I have the Farm Game for Nathan and he still enjoys playing with the set up we have even though the farm game is meant for a younger student. I also have several other printed materials for grammar and parts of speech. Eventually I will finish his grammar boxes and his sentence modeling set, but for now he is enjoying creating sentences with a set of plastic tiles a friend gave us. The colors don't coordinate with Montessori, but that actually has an advantage for Nathan as he was starting to memorize the colors instead of what part of speech we were working on.
While his older brother works on a variety of other activities, Nathan can play a variety of games with the letter tiles and work on creative writing. Recently he created a sentence that led to a discussion on verb tenses and how to make the verb tense match to the rest of the sentence. We also worked on writing the sentence on our home printed paper (we use Handwriting without Tears model currently, so I created a custom size paper for him).
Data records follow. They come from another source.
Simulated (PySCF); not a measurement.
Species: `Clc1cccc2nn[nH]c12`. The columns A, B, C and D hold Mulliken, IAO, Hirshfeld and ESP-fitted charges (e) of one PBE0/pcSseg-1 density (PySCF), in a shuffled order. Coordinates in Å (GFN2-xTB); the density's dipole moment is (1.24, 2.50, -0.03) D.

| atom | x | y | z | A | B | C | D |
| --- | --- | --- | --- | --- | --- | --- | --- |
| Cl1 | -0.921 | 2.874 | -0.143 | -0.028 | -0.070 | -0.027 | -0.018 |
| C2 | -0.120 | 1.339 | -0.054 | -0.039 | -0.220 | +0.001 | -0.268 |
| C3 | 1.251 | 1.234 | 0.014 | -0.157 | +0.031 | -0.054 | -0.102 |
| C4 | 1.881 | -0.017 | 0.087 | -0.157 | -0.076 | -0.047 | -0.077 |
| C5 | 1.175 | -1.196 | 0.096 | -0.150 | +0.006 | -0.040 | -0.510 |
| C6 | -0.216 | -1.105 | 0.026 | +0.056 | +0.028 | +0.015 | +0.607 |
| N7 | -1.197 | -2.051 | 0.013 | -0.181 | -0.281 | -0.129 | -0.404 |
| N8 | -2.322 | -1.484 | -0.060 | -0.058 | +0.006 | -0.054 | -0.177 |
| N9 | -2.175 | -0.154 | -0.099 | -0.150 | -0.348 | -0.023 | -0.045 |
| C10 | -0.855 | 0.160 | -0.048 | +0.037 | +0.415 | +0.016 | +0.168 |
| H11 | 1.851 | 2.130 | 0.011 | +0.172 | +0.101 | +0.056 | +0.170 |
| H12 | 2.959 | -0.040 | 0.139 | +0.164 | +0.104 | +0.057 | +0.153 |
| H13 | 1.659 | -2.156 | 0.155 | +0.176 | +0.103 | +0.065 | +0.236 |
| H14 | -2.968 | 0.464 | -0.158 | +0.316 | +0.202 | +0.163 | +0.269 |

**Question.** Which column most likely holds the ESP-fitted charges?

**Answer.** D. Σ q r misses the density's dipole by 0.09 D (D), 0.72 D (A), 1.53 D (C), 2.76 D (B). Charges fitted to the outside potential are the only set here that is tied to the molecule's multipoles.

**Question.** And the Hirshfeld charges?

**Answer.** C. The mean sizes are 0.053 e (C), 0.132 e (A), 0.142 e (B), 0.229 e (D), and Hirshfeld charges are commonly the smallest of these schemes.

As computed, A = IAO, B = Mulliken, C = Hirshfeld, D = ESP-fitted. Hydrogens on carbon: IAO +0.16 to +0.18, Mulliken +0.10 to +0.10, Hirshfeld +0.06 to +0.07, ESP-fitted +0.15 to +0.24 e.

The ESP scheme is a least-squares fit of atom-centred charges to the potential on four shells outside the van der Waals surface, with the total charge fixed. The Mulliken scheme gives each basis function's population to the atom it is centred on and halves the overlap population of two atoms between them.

Write the sentence and then write 2 additional senteneces that expand on the subject in the initial sentence is one of our daily tasks. Another thing these tiles have been very good for is self directed clean up, they have their own bucket with lid and when we are done with the activitiy the tiles fit in the bucket and are returned to the Language Arts Shelf in the Resource Room. As a way to encourage sharing with Daddy, Nathan is allowed to leave his completed paper on the table until he shows Daddy the work, then the paper is filed in his workbox under finished works.
We have also played a couple of rounds of Story Cubes to encourage Creative Writing and Creative Thought.
I do allow Nathan to explore writing with either hand as he shows ambidexterous tendancies and I want to encourage whatever is most comfortable to him.
Later this fall, I am going to have Nathan help me "build" grammar boxes and a few custom sentence strips. I am thinking we will use a modified idea, but still work with each part of speech progressively.
We are taking it at his pace rather than falling into a pattern of what the books say he is suppose to.